Life Stories #10: Cris Beam

Life Stories: Cris Beam
photo: CrisBeam.com

In this installment of Life Stories, a Beatrice podcast series of interviews with memoirists about their lives and the art of memoir writing, I chat with Cris Beam, the author of Mother, Stranger, a long essay published digitally by The Atavist, which specializes in long-form narrative nonfiction. As such, some time in our conversation is spent talking about the technological innovations available to Beam in presenting her autobiographical story—from supplementary audio and video to a timeline which puts the events she writes about, after learning from a stranger about her mother’s death spurred her to revisit the memories of her childhood years, into a chronological order, allowing readers to absorb the material from another perspective.

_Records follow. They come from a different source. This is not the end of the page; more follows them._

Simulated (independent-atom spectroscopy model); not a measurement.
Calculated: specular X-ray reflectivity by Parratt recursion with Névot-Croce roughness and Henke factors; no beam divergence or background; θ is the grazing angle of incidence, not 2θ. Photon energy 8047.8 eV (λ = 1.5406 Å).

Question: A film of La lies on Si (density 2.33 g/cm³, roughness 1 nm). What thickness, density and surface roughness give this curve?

But we also discuss things that all memoir writers have to face, such as telling the story of your relationships when the other people involved make it clear they don’t want to be included, how to communicate a memory or an experience when you don’t have the vocabulary to articulate what has happened, and the fact that finding the answers to questions about your past doesn’t always bring closure and healing…

Cris Beam is the author of Transparent, a journalistic portrait of the transgendered teens she worked with at a Los Angeles support center, and the YA novel I Am J. Her next book, Falls The Shadow: The Crisis of American Foster Care, will be published in 2013.

Listen to Life Stories #10: Cris Beam (MP3 file); or download the file by right-clicking (Mac users, option-click).

(On a technical note: This is my first “field recording” for Life Stories, in that we conducted the interview in the back corner of a downtown restaurant. I was quite pleased to learn, through trial and error, that the Audacity sound editing software was able to strip away the greater portion of the background noise, but you will still hear the occasional clang or other such noises—yet not so many, I hope, as to distract from Beam’s personal and professional revelations.)